Re: Interrupts, smp_load_acquire(), smp_store_release(), etc.
From: Paul E. McKenney
Date: Sat Oct 20 2018 - 17:12:40 EST
On Sat, Oct 20, 2018 at 04:18:37PM -0400, Alan Stern wrote:
> On Sat, 20 Oct 2018, Paul E. McKenney wrote:
>
> > The second (informal) litmus test has a more interesting Linux-kernel
> > counterpart:
> >
> > void t1_interrupt(void)
> > {
> > r0 = READ_ONCE(y);
> > smp_store_release(&x, 1);
> > }
> >
> > void t1(void)
> > {
> > smp_store_release(&y, 1);
> > }
> >
> > void t2(void)
> > {
> > r1 = smp_load_acquire(&x);
> > r2 = smp_load_acquire(&y);
> > }
> >
> > On store-reordering architectures that implement smp_store_release()
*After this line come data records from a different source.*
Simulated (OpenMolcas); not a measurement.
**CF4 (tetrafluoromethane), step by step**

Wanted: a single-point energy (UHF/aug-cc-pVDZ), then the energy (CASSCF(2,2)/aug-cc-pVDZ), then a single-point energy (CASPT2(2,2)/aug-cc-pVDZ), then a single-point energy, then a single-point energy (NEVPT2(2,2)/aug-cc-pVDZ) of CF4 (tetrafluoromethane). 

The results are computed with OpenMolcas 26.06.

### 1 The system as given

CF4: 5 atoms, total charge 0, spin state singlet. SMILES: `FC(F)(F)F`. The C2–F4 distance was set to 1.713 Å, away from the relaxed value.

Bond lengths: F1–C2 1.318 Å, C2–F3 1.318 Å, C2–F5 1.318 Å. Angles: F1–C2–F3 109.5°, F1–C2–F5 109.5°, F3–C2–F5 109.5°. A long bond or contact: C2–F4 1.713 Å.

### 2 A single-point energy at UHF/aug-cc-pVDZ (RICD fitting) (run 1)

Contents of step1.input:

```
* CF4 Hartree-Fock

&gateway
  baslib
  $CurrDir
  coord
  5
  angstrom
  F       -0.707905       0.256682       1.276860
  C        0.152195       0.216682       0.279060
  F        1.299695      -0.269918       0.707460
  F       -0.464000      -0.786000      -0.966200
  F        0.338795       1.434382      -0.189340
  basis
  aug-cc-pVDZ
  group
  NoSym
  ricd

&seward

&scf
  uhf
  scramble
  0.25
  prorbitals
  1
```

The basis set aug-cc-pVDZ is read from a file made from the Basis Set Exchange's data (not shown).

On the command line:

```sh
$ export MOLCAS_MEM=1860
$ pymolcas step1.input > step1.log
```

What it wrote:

> > as a memory-barrier instruction followed by a store, the interrupt could
> > arrive betweentimes in t1(), so that there would be no ordering between
> > t1_interrupt()'s store to x and t1()'s store to y. This could (again,
> > in paranoid theory) result in the outcome r0==0 && r1==0 && r2==1.
>
> This is disconcerting only if we assume that t1_interrupt() has to be
> executed by the same CPU as t1(). If the interrupt could be fielded by
> a different CPU then the paranoid outcome is perfectly understandable,
> even in an SC context.
>
> So the question really should be limited to situations where a handler
> is forced to execute in the context of a particular thread. While
> POSIX does allow such restrictions for user programs, I'm not aware of
> any similar mechanism in the kernel.
Good point, and I was in fact assuming that t1() and t1_interrupt()
were executing on the same CPU.
This sort of thing happens naturally in the kernel when both t1()
and t1_interrupt() are accessing per-CPU variables.